When developer John Kane of Kane Realty Corp. decided not to renew the Bruegger’s lease two years ago, he said at the time that he wanted, with this essential piece of real estate, to go in a different direction. Those wary of the chain restaurants and big box stores that often crop up in expensive new developments like North Hills were pleased to learn that the space’s new tenant wouldn’t be another national brand but a local entrepreneur. 

Mike Smith
Mike Smith

Mike Smith, the president and chief operating officer at Kane Realty, says the company is committed to supporting local restaurateurs and has been working intentionally to create great spaces for them and other local business owners. He points to Rosewater, as well as Coquette and Vivace, as examples of that commitment in North Hills. 

Downtown, Luang Prabang, a Laotian concept from the owners of Bida Manda and Brewery Bhavana, will occupy the marquee ninth floor space in The Dillon. And the upcoming Smoky Hollow development on West Street will, Smith says, have “a very targeted focus on local operators,” including local restaurants, bars, cafes, retailers and other business owners. 

“There are so many great local chefs and food purveyors in Raleigh and we are trying to create spaces and places in advance for what we believe is the need,” Smith says. “We know there is work that needs to be done together to make it a success. We want to make sure we’re thoughtful in the design as we think through it and try to anticipate what a local restaurateur is able to be.”

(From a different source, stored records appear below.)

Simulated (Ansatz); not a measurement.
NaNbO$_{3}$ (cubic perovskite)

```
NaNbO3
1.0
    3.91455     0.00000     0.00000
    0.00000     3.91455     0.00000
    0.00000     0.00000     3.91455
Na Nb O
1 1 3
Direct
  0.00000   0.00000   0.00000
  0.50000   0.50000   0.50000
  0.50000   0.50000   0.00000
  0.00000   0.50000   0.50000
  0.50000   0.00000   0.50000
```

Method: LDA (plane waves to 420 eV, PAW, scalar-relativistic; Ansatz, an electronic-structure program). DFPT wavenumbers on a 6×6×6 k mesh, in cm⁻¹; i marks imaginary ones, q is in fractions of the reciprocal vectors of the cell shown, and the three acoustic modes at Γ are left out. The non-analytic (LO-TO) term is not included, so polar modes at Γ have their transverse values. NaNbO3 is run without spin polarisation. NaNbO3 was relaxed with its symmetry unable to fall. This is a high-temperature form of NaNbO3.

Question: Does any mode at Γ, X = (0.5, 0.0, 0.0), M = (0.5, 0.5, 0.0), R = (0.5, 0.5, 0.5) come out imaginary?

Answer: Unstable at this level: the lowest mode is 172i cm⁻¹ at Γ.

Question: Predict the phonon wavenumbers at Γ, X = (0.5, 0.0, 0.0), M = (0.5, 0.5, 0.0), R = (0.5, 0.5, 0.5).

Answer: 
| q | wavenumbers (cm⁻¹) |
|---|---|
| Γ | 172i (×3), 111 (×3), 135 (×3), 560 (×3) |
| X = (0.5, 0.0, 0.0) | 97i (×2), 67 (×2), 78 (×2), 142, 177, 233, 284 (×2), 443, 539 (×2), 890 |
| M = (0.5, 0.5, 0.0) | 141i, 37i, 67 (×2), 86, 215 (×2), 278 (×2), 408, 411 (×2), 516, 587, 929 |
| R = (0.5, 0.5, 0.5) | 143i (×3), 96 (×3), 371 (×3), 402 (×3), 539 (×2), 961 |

Bakatsias says roses signify balance to him, which is why he chose to name his newest restaurant “Rosewater.”

“Balance, whether it’s in food or spirituality, whether in fun and laughter, whatever life chooses to be and how it is, there is always some kind of balance that is necessary. [Here], we want to have this European romance but we spice it up some. I love the aroma of rosewater, but you have to use it in balance.”

Another aspect of life that requires balance? How we choose to build our communities. 

“I guess chains are necessary for this community to be successful,” Bakastias says, “but I was delighted that [Kane Realty] was responsible enough to realize that [this space] is a little jewel and they wanted it to be independent. I saw it, we both met and it was like this perfect marriage. I’m excited to see more of this so we can have a balance in the community.”